People's History of the United States_ 1492 to Present, A - Zinn, Howard [25]
It was a complex chain of oppression in Virginia. The Indians were plundered by white frontiersmen, who were taxed and controlled by the Jamestown elite. And the whole colony was being exploited by England, which bought the colonists’ tobacco at prices it dictated and made 100,000 pounds a year for the King. Berkeley himself, returning to England years earlier to protest the English Navigation Acts, which gave English merchants a monopoly of the colonial trade, had said:
. . . we cannot but resent, that forty thousand people should be impoverish’d to enrich little more than forty Merchants, who being the only buyers of our Tobacco, give us what they please for it, and after it is here, sell it how they please; and indeed have forty thousand servants in us at cheaper rates, than any other men have slaves. . . .
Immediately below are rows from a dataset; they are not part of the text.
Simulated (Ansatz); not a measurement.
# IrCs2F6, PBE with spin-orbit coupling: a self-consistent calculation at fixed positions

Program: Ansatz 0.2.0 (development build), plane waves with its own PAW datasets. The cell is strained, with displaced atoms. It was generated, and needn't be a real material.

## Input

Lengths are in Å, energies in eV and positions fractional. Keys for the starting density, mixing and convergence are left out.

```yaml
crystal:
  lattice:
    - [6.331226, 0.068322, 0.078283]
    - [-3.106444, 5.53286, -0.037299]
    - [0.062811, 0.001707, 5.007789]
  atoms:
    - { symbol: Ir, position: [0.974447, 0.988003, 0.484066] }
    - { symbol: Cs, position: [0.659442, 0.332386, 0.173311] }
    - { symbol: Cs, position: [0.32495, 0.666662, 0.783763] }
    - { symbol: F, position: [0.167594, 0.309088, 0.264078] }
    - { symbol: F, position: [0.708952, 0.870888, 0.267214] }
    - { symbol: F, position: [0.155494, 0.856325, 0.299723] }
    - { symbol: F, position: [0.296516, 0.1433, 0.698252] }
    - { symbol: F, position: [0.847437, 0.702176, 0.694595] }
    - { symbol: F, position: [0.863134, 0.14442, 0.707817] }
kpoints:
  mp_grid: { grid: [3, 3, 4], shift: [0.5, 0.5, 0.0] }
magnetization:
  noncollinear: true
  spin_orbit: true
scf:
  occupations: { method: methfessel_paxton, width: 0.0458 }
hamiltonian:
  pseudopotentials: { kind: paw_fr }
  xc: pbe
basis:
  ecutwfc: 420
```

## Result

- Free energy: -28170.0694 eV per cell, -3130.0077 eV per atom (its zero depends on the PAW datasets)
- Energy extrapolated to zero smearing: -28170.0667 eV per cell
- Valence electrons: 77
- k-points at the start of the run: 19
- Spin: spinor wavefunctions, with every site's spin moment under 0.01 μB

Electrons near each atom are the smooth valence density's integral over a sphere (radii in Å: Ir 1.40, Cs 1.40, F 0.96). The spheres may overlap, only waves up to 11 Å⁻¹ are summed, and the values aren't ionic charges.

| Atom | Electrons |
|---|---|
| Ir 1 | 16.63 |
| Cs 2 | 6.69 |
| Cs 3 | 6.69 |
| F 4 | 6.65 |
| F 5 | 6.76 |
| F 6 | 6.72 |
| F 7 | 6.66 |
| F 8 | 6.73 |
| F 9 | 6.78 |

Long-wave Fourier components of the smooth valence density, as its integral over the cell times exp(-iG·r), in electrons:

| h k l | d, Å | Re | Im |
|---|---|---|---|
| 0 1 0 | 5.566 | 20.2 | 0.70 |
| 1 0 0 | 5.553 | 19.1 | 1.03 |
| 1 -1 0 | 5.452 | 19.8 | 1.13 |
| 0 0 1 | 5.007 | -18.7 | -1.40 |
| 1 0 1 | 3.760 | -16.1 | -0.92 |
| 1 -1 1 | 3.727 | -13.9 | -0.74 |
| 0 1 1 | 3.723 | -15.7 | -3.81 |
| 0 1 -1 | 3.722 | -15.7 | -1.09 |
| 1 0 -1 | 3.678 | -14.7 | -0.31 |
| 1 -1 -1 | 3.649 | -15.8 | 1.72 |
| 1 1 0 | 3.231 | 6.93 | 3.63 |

From the testimony of the governor himself, the rebellion against him had the overwhelming support of the Virginia population. A member of his Council reported that the defection was “almost general” and laid it to “the Lewd dispositions of some Persons of desperate Fortunes” who had “the Vaine hopes of takeing the Countrey wholley out of his Majesty’s handes into their owne.” Another member of the Governor’s Council, Richard Lee, noted that Bacon’s Rebellion had started over Indian policy. But the “zealous inclination of the multitude” to support Bacon was due, he said, to “hopes of levelling.”
“Levelling” meant equalizing the wealth. Levelling was to be behind countless actions of poor whites against the rich in all the English colonies, in the century and a half before the Revolution.
The servants who joined Bacon’s Rebellion were part of a large underclass of miserably poor whites who came to the North American colonies from European cities whose governments were anxious to be rid of them. In England, the development of commerce and capitalism in the 1500s and 1600s, the enclosing of land for the production of wool, filled the cities with vagrant poor, and from the reign of Elizabeth on, laws were passed to punish them, imprison them in workhouses, or exile them. The Elizabethan definition of “rogues and vagabonds” included:
. . . All persons calling themselves Schollers going about begging, all Seafaring men pretending losses of their Shippes or goods on the sea going about the Country begging, all idle persons going about in any Country either begging or using any subtile crafte or unlawful Games . . . comon Players of Interludes and Minstrells wandring abroade . . . all wandering persons and comon Labourers being persons able in bodye using loytering and refusing to worke for such reasonable wages as is taxed or commonly given. . . .
Such persons found begging could be stripped to the waist and whipped bloody, could be sent out of the city, sent to workhouses, or transported out of the country.
In the 1600s and 1700s, by forced exile, by lures, promises, and lies, by kidnapping, by their urgent need to escape the living conditions of the home country, poor people wanting to go to America became commodities of profit for merchants, traders, ship captains, and eventually their masters in America. Abbot Smith, in his study of indentured servitude, Colonists in Bondage, writes: “From the complex pattern of forces producing emigration to the American colonies one stands out clearly as most powerful in causing the movement of servants. This was the pecuniary profit to be made by shipping them.”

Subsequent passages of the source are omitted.